Hitachi

Hitachi Advanced Database Setup and Operation Guide


16.16.10 Hardware-related problems (when the multi-node function is being used)

This subsection explains the steps to take when a hardware-related problem occurs.

Organization of this subsection

(1) Steps to take when a disk failure occurs

For details about the action to take when a disk failure occurs, see 15.4 Disk-related problems.

(2) Steps to take when the disk becomes full

(a) When the space shortage is caused by the DB area files

When the disk become full because of an increase in the size of the DB area files, take the necessary steps based on the explanations in the following subsections:

(b) When the space shortage is caused by a factor other than the DB area files

(3) Steps to take when a communication failure, CPU failure, or power supply failure occurs

This subsection explains the steps to take when a communication failure, CPU failure, or power supply failure occurs.

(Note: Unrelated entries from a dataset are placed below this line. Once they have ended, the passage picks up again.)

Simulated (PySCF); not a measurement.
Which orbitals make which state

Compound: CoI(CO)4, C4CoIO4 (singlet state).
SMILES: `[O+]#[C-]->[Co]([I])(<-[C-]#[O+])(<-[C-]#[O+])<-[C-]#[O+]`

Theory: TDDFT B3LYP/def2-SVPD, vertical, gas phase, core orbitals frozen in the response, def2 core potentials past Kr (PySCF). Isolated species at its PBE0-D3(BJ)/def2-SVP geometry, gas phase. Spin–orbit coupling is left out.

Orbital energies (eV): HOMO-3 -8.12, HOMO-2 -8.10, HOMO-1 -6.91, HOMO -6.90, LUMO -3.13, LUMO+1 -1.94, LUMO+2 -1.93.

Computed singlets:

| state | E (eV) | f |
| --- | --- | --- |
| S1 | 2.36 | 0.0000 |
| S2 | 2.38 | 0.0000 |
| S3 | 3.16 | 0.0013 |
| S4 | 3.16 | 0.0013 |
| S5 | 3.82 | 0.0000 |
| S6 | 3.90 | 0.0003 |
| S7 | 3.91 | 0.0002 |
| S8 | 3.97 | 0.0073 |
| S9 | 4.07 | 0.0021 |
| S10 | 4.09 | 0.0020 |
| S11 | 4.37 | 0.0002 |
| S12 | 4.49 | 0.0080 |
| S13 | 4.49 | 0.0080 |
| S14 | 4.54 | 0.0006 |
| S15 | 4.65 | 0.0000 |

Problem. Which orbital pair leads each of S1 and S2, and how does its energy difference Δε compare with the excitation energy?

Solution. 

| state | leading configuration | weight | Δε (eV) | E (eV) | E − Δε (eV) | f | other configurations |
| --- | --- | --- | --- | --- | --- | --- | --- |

(a) When a communication failure occurs between the HADB client and the HADB server on the master node

In this case, the applicable transaction returns an error indicating that a communication failure has occurred. If this happens, perform the following procedure.

Procedure:

  1. Separate the master node where the communication failure occurred, from the multi-node configuration

    Switch the master node by executing a command. The master node where the communication failure occurred, is separated from the multi-node configuration. For details about how to switch over the master node by using a command, see 16.7 Switching over the master node by using a command.

  2. Investigate and address the cause of the communication failure

  3. Return the node you separated in step 1, back to the multi-node configuration

    For details about how to return nodes to a multi-node configuration, see 16.15.3 Returning a node to the multi-node configuration.

(b) When a communication failure occurs between the HADB client and the HADB server on a slave node

In this case, the applicable transaction returns an error indicating that a communication failure has occurred.

Investigate the cause of the communication failure. If you cannot take a corrective action immediately, terminate the HADB server on the slave node where the failure occurred.

(c) When a communication failure occurs between nodes

The following explains the action to take when a communication failure occurs between nodes. The action to take differs depending on whether you are using host reset or SCSI reservation for shared disk.

  • When using host reset

    If a communication error occurs between nodes, the HA Monitor detects a node failure. At this time, HA Monitor decides which nodes to separate from the multi-node configuration. If the master node is one of the nodes that are separated from the multi-node configuration, the master node is switched over.

    The server machines of nodes that are separated from the multi-node configuration are stopped by HA Monitor (the power for the server machines is shut off). If a server machine does not stop, execute the HA Monitor monswap command, and then stop the server machine manually.

    Then, restart the server machine, and investigate and address the cause of the communication failure.

    After taking the aforementioned steps, return the relevant nodes to the multi-node configuration as necessary. For details about how to return nodes to a multi-node configuration, see 16.15.3 Returning a node to the multi-node configuration.

  • When using SCSI reservation for shared disk

    If a communication error occurs between nodes, the HA Monitor detects a node failure. At this time, HA Monitor decides which nodes to separate from the multi-node configuration. If the master node is one of the nodes that are separated from the multi-node configuration, the master node is switched over. The server machines of nodes that are separated from the multi-node configuration are not stopped.

    In this case, investigate and address the cause of the communication failure. After taking the aforementioned steps, return the relevant nodes to the multi-node configuration as necessary. For details about how to return nodes to a multi-node configuration, see 16.15.3 Returning a node to the multi-node configuration.

    If the failure is on the monitoring path of HA Monitor, you need to recover the path by using the monlink command of HA Monitor. For details, see Hot standby operation when a failure occurs in the manual HA Monitor for Linux(R) (x86).

(d) When a CPU failure occurs

If a CPU failure occurs on a slave node, that slave node is separated from the multi-node configuration.

If a CPU failure occurs on the master node, the master node is switched over. The master node where the CPU failure occurred, is separated from the multi-node configuration.

After restarting the OS, investigate and address the cause of the problem. After addressing the problem, return the separated nodes back to the multi-node configuration as necessary. For details about how to return nodes to a multi-node configuration, see 16.15.3 Returning a node to the multi-node configuration.

(e) When a power supply failure occurs

If a power failure occurs on a slave node, that slave node is separated from the multi-node configuration.

If a power failure occurs on the master node, the master node is switched over. The master node where the power failure occurred, is separated from the multi-node configuration.

After restarting the OS, investigate and address the cause of the problem. After addressing the problem, return the separated nodes back to the multi-node configuration as necessary. For details about how to return nodes to a multi-node configuration, see 16.15.3 Returning a node to the multi-node configuration.